Fixing recreational data should be straight-forward, but it’s not.

One of the most confusing debates in all of fisheries management these days is the subject of NOAA Fisheries recalibrating its own historical recreational harvest data (not to be confused with the controversy over calibrating state fisheries data with federal data – that’s an entirely different recalibration controversy).

In its simplest form, this recalibration is the method by which NOAA’s historical recreational harvest data for a species of fish is recalculated using improved techniques. The controversy comes because the process often (but not always) yields a larger allocation of fish to the recreational sector. These percentage shifts can be quite large, but because the process deals solely with recreational data, the impact to the commercial sector is zero in terms of that sector’s poundage quota. Nevertheless, commercial harvesters opposed to any benefit to the recreational sector under any circumstances are preparing for battle over what should be a routine, automatic adjustment.

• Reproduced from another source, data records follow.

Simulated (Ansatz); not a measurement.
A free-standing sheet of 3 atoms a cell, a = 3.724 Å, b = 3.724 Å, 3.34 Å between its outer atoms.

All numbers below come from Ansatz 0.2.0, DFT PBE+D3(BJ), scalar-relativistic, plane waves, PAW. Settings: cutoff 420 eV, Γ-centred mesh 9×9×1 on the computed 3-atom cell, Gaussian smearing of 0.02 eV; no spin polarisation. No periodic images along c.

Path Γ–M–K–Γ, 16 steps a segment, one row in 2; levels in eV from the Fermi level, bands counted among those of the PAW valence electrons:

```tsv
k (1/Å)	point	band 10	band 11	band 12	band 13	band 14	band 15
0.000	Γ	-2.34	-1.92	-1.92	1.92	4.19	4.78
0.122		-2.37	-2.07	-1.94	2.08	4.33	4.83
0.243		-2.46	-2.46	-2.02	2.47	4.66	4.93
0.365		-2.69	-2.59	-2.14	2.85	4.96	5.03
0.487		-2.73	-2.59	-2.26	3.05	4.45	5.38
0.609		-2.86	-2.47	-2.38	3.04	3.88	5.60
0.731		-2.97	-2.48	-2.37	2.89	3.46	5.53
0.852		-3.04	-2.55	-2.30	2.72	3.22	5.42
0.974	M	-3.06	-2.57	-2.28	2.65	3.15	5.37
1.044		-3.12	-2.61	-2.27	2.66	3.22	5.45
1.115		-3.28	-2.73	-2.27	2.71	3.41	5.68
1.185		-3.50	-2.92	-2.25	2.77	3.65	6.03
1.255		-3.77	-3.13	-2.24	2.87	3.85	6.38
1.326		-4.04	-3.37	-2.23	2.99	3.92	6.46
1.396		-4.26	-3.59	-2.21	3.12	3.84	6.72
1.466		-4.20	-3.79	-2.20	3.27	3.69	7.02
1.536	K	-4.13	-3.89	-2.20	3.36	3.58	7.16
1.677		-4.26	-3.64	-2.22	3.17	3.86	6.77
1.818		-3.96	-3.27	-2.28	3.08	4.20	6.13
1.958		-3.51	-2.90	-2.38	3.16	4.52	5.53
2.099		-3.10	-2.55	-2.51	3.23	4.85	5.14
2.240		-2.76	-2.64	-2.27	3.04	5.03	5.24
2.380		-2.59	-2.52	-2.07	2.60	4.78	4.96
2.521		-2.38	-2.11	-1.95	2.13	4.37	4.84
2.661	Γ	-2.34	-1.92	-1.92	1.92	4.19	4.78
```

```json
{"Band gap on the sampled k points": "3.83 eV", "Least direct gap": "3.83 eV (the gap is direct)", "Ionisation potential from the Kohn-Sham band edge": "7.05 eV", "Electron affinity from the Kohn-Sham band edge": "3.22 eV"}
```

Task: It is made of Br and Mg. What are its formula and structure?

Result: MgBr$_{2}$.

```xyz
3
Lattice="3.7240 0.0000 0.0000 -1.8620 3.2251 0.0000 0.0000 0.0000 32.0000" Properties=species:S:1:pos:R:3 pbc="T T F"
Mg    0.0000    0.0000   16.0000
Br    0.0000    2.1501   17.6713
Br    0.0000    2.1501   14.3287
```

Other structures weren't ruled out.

To begin, you must understand how NOAA Fisheries has collected recreational harvest data and how that process is being updated. The NOAA Fisheries program for collecting recreational fishing catch data is called the Marine Recreational Information Program (MRIP). MRIP consists of two components and the first is the angler intercept portion, where an interviewer approaches you at a boat ramp or an ocean pier or marina and asks to see your catch, among other questions. From this they estimate the Catch per Trip.

The second portion of the survey was done by telephone. Someone would call household landlines and ask how many times whoever answered went fishing in the past few weeks. Not that many years ago, this process was entirely random. Surveyors would call coastal households with no indication anyone there even fished other than the fact that it was a coastal household. Recreational licensing systems have narrowed down the universe of potential call recipients at least to households with a registered angler. The information from this landline call would be used to estimate the Number of Trips that anglers had taken.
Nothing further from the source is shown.